Nigeria’s performance at the just concluded Olympics should make us question not just our sports system but the very way we think about success as a nation. Once again, our athletes stepped onto the global stage with dreams in their hearts and the weight of a nation’s expectations on their shoulders. Yet, we return home with the familiar disappointment not just a lack of medals, but a lack of direction.

The problem is not that we lack talent. Athletes like Tobi Amusan show us what is possible when Nigerians are given the opportunity to excel. But even their moments of brilliance cannot hide the rot at the core of our sports development. We celebrate individual triumphs, but we fail to ask why we can’t replicate that success across the board. The answer is simple: our sports problem is a thinking problem.

Other nations have turned their raw talent into sustained dominance by institutionalizing success. They invest in infrastructure, create robust training systems, and ensure that their athletes are supported from the grassroots to the global stage. Nigeria, on the other hand, remains trapped in a cycle of mediocrity. We celebrate the occasional star, but we do nothing to build the systems that can consistently produce world-class athletes.

This isn’t just a sports issue it’s a national issue. Mediocrity has become embedded in our culture. From sports to education to politics, we have normalized the idea that only a few can succeed, while the majority are left to struggle. We write stories about the individual successes of our global stars, but we ignore the thousands of Nigerians whose potential is crushed by a system that refuses to think.

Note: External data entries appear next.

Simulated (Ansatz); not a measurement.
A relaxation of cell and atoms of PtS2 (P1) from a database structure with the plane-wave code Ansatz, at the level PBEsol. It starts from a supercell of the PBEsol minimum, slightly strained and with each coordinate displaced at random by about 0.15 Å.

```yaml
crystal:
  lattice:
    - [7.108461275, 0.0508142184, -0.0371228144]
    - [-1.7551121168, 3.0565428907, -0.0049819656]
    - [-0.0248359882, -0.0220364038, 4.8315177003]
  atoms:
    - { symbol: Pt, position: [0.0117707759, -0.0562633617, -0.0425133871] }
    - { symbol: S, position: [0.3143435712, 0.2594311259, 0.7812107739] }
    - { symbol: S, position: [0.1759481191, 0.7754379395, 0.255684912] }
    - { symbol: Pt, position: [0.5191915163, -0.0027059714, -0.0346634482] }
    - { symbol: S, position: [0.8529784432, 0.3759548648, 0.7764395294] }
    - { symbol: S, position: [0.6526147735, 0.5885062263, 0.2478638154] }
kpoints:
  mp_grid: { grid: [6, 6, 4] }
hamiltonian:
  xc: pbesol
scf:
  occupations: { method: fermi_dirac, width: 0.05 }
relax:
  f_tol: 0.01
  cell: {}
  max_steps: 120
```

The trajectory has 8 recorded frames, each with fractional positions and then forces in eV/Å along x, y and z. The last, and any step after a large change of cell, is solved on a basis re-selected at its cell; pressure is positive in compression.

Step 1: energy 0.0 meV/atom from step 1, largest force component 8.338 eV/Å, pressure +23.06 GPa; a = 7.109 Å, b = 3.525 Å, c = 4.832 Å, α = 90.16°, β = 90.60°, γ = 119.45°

This is why Nigeria struggles on the world stage. Our athletes aren’t just competing against their opponents; they’re competing against a system that is designed to fail them. They are forced to fight for resources, juggle inadequate training facilities, and navigate a maze of administrative incompetence. And when they do achieve success, it’s often despite the system, not because of it.

The time for short-term fixes and superficial celebrations is over. Nigeria must rethink its approach to sports and to success in general. We need to move beyond the narratives of individual brilliance and start building institutions that nurture talent, reward excellence, and create the conditions for sustained achievement. If we don’t, we will remain a nation of wasted potential, forever on the fringes of greatness.

The Olympics have exposed the truth: Nigeria’s mediocrity is self-inflicted, and it will continue to haunt us until we break the cycle and start thinking differently. The question is, do we have the courage to do so?

 

Shaakaa Stephanie Sewuese
University of Agriculture, Makurdi.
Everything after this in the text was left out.